Linux Has Seen 30k+ Commits So Far This Year
Written by Michael Larabel in Linux Kernel on 14 July 2016 at 09:51 AM EDT. 4 Comments
Being half-way now through the year and Linux 4.7 coming later this month, I figured it would be fun to run some statistics on the Linux kernel Git repository to see how this year is stacking up compared to past years.

When running GitStats on the mainline kernel tree as of yesterday, there were 21,718,865 lines of code reported across 603,345 commits by 15,430 different authors.

So far this year there have been 30,018 commits, which for half-way through the year is down slightly on a commit count basis compared to prior years. Last year in total there were 74k commits, 75k commits in 2014, 70k in 2013, etc. However, on a line count/removal basis, 2016 has been going well for the Linux kernel.

So far this year there have been 2.3 million lines added and 1.48 million lines deleted, compared to 2016 that saw a total of 3.4 million lines added and 1.6 million lins removed. In 2014 there were 3.6 million lines removed and 2.4 million lines removed. If the 2016 trends keep up, we could see more than 4 million lines added this year, a volume we haven't seen since 2012.

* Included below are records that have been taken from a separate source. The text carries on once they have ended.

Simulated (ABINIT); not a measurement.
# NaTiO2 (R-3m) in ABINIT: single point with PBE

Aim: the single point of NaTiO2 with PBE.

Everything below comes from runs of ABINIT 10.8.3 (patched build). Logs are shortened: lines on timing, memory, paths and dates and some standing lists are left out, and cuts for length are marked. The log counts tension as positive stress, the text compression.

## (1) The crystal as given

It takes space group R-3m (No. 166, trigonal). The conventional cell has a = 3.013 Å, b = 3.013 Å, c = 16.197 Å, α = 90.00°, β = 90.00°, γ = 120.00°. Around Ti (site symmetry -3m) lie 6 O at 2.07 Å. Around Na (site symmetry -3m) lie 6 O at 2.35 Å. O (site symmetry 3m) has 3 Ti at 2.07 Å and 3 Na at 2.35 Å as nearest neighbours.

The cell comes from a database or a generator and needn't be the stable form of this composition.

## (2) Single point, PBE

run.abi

Besides Linus Torvalds, the most prolific authors to the Linux kernel so far this year have included Arnd Bergmann, David S. Miller, Al Viro, Mark Brown, and Jes Sorensen. In total there have been 2,461 different authors to the Linux kernel so far this year. Red Hat and Intel continue to be the two leading companies contributing to the Linux kernel, at least in regards to email addresses.

The 21.7 million lines in the kernel tree is currently distributed among 54,401 files. If you want to dig through more Linux Git statistics, see here.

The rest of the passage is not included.